One of the TOP SECRET features that Apple refused to disclose during Leopard’s first preview in August 2006 was the new User Interface of Mac OS X Leopard, which Apple has referred to in its marketing as the New Desktop. This includes a new translucent menubar (originally transparent, but grumbles from users got Apple to make it a little more substantive), a new reflective/3-D Dock with Stacks, and a new unified Aqua user interface which completely eliminates the pinstripe/white gradient design and the brushed metal windows. While some of these changes help to refine the Mac OS X interface as cleaner and more pulled together, many of these changes are superfluous and unnecessary, and in some cases, downright distracting.
I’m a big believer of what Merlin Mann preaches: the simpler your desktop is, the less chance you have of getting distracted. I don’t think you necessarily have to have ADD to be easily distracted by computers–computers are very distractible, and that’s one of the reasons that I don’t like Windows with all of its popup speech bubbles and all that. On that very note, the new translucent menu bar and the reflective Dock don’t sit very well with me.

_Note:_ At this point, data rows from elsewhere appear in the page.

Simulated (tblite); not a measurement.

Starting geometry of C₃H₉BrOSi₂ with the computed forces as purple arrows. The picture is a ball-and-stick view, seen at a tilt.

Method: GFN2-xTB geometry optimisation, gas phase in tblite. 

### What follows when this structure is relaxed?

The translucent menu bar looks okay when you have either a very dark background or a very light background underneath the menu bar, because in that case the menu bar actually looks reminiscent of Tiger’s menu bar (albeit less glassy goodness), which I actually got used to. Props to Apple’s marketing team for choosing a really nice default background that allows them to say “See? The menu bar is perfectly normal.” But just wait until you choose a desktop with colors, or horror of horrors, with changing things up in the menu bar area, and suddenly you find yourself looking at a very distracting menu bar. Suppose (as an example) that I still liked the old Aqua Blue background, and had that selected. Guess what? I’ve now got a menubar with a bright, light blue background glaring at me all the time. Pick that grass example that Apple used from June-October 2007, and you’ve got a bright green background. Until I upgraded to Leopard, I had a desktop of the Golden Gate Bridge on my desktop, but one big reason that prompted me to change it was because the middle of my menu bar was showing the top of the golden gate bridge all the time–that’s distracting. But what if it was something with changing colors up in the menu bar area, like many personal photos do–alternating light and dark colors would actually make it quite difficult to see the names of certain menu items. You see, my work environment on my computer is one where I like to have my applications take up every single pixel of the full screen view. My e-mail is full screen, my web browser is full screen, GarageBand (when I’m podcasting) is full screen, Pages and Microsoft Word are full screen, you get the idea. The translucent menu bar might look good when every window is closed and I’m looking at the desktop, but most of the time, the translucent menu bar just serves as a distraction, and I hate it. My advice to Apple: You know that System Preferences pane called “Appearance” which hasn’t seen any changes over the past few OS X releases? How about letting us CHOOSE the opacity of our menu bars, rather than you deciding for us? That would make me and many others MUCH happier.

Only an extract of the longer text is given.